So, if I am being completely honest, (and I try to always be when writing to you), another hard part of fostering and rescuing is seeing how many people around me support the awful practice of animal breeding. How many of my friends and acquaintances gush about wanting a specific breed and how their only choice was to buy from a breeder or puppy mill because their shelter didn’t have the breed they want. The hardest part is that they don’t realize what they are funding—the very practice that ultimately puts dogs and cats in shelters—the very animals that I have dedicated all my free time to rescuing, fostering, and rehoming.
If you’re reading this and considering adding a cat or dog to your family, I urge you to look beyond a romanticized breed. I urge you to go to your local shelter. I urge you to save a life instead of purchasing one. I urge you to adopt. (Hell, you may even save a few hundred—if not thousand—dollars!)
Of all the dogs I have fostered and eventually let go of, leaving these two gentle giants was the hardest. I only had a few hours with them before finding their home. I wanted more. But I had done my job and it was time to let go. And so, I did. While I still think about them, hoping they’re happy, missing their grateful faces as I hand fed them treats, I know I did the best I could.

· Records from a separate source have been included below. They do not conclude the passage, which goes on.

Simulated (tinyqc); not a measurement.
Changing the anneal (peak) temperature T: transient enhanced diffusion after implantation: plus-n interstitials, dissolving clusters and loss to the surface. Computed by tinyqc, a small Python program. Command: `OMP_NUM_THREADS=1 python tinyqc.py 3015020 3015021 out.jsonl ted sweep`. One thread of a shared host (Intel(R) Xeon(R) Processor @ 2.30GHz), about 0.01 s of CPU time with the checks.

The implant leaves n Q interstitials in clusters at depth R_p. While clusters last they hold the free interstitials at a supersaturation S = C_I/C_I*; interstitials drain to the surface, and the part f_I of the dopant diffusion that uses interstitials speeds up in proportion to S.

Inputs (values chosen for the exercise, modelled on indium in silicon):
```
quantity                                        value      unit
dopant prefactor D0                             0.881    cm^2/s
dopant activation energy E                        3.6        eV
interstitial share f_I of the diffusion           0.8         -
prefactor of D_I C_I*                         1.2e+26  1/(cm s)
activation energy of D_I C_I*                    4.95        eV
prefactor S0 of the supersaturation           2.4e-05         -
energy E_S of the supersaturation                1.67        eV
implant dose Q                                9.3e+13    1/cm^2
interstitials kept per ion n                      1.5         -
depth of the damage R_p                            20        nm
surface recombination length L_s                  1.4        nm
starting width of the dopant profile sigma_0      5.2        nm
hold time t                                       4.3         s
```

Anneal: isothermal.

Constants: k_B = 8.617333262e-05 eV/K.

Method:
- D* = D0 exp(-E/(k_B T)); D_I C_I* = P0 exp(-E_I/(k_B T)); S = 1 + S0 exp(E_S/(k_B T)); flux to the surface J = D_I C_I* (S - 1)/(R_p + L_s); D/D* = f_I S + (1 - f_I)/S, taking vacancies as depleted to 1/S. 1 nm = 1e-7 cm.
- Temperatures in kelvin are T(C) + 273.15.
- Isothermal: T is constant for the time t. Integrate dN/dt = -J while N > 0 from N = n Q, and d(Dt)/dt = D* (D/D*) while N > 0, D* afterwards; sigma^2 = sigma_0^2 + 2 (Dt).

I have fostered 20 dogs. And of those 20 dogs I have rehomed 18, adopted one, and lost one. I cried when I let each of them go. I keep in touch with some of their adopters. I still think about each and every one of them nearly every day. I still tear up occasionally thinking about them. But I will take all of the tears in the world if it means they never have to wonder where their next meal is coming from because they are finally safe and loved.